Regions and nations of Britain have become still more economically divided in recent decades. This is sometimes supposed to have led to misery, distrust and political alienation in poorer regions, which might accordingly have developed more left wing, pro-welfare and authoritarian attitudes. This paper assesses the extent to which social and political attitudes in different regions and nations of Britain have indeed become more polarised, in line with regional economic divergence.

The author's analysis is primarily based on the British Social Attitudes (BSA) survey series, which started in 1983. Keeping Scotland separate, within England and Wales we find broad North-South regional economic divergence, especially with respect to London, but surprisingly little sign of corresponding divergence on a wide variety of social and political attitudinal measures, including happiness, interpersonal trust, political trust, political engagement, economic values, liberal values and party support.
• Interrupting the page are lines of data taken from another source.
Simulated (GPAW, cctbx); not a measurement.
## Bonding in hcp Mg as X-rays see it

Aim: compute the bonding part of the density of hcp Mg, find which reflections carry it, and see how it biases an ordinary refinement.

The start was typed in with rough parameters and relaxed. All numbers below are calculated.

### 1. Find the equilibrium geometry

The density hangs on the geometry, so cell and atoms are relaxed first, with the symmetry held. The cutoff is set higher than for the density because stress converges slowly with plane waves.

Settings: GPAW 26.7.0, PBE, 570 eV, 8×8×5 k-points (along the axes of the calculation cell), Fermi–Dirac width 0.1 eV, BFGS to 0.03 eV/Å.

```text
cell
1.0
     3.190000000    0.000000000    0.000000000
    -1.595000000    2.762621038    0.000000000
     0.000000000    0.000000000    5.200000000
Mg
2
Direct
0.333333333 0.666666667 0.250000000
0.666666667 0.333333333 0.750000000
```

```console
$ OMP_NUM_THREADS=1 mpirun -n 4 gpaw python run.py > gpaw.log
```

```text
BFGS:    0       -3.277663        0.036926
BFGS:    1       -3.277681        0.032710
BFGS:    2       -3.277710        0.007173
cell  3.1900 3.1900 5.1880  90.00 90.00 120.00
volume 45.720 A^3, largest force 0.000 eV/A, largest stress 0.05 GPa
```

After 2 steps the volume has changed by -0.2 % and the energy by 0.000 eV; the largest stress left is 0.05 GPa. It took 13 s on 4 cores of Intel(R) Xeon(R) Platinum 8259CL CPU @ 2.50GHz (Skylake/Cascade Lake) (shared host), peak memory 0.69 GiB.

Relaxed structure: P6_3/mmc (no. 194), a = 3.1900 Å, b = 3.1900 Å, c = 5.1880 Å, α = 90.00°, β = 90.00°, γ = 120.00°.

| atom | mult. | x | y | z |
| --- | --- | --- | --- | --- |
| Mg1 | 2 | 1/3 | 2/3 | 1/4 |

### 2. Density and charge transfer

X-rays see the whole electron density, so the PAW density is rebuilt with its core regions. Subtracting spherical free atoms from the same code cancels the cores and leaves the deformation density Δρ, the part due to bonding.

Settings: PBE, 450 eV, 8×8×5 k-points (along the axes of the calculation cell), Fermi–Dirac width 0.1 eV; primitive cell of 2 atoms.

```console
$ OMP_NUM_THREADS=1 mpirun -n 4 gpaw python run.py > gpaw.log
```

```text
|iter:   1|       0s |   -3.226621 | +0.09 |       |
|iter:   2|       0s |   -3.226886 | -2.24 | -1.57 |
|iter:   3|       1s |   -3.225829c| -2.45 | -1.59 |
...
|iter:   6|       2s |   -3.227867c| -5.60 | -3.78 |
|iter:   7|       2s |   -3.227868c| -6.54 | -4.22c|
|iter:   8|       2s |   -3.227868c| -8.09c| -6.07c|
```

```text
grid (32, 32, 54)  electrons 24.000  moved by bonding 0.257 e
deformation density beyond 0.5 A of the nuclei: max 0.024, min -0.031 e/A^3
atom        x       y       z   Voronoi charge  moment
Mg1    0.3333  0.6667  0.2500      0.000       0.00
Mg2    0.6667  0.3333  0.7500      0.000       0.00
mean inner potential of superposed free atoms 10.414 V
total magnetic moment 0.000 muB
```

There have been only slight tendencies for worsening self-reported health outcomes and greater political alienation in the North relative to the South, but also some convergence on economic left-right attitudes and party support. One possible reason for the absence of much North-South socio-political divergence is that greater prosperity in the South may have been a mixed blessing, as greater income growth has been accompanied by intra-regional inequality and higher cost of living. While there has been remarkably little change in broad North-South socio-political divides over the past forty years, in various respects both London and Scotland have followed distinct trajectories.